TJ: You have a lot of connections with Rei Kawakubo and with Yohji Yamamoto. How did you establish such a strong connection with them?


PR: What they do has touched me very deeply, I was always fascinated and since the beginning, I was very touched by the creativity and the elegance and the sense of beauty from Rei and Yohji. I think they felt the same with my pictures so we slowly got in contact. They are of course Japanese so their roots are very far from mine, but they feel my roots and I feel theirs. They are both geniuses, they really are artists, not just fashion designers.


TJ: Although she says she’s a business woman…

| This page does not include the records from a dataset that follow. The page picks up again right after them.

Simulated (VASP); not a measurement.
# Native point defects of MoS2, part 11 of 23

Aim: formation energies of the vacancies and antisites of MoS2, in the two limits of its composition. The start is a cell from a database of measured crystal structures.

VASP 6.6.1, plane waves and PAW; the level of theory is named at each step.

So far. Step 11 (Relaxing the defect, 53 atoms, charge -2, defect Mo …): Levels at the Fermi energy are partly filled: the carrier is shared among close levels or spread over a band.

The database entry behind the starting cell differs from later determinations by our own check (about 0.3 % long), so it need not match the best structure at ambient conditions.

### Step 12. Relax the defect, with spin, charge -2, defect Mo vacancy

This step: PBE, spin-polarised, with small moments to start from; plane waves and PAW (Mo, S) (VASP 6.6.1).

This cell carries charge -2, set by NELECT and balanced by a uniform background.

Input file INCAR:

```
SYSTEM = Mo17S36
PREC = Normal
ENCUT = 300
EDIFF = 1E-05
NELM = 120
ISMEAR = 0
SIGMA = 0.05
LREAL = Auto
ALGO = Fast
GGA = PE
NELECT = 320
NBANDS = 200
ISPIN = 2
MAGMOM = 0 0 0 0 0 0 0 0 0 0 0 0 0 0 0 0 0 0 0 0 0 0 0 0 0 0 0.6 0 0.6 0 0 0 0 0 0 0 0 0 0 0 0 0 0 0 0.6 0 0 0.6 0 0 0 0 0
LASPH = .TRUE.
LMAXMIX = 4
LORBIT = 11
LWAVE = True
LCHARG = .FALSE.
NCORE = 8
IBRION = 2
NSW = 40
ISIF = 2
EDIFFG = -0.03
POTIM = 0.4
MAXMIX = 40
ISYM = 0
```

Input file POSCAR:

PR: She says she’s a businesswoman but she’s an artist, she takes risks all the time, as an artist you do. She always pushes the boundaries a little bit further. I think she’s fantastic. Yohji too.


TJ: Who was your master?


PR: My real master was an Italian photographer in Ravenna, the place I was born. He did everything: industrial photography, theatre photography, football matches, weddings. So he had a lot, a lot of stuff, all the single 8 x 10s. He had a camera for everything.


TJ: How old were you?


PR: I was 17 or 18 and so every afternoon after school, I went to his studio. He was doing his prints himself, he had a dark room. The studio was not at all like a fashion studio or a professional photographer’s studio. It was an apartment. It was interesting, everything from him was interesting, he was a good teacher. This was my school in a way and then when I came to Paris, I was assisting and, by chance, I went to see Bourdin and Newton but I was not lucky with them. Bourdin asked me which star sign I was, I said I was Libra, and he said, “oh no I don’t like Libras”. Haha! So finally I found Laurence Sackman and he was a young photographer. Crazy guy, but a fantastic photographer. From him I learnt a lot, the professional way to work, very solid. He told me something I will never forget, he said “you know, your camera should be very solid in the tripod; the tripod very solid in the floor. But your mind should be completely free”. And this I think is a good lesson. The technique needs to be strong but the imagination should be completely free and flying all the time.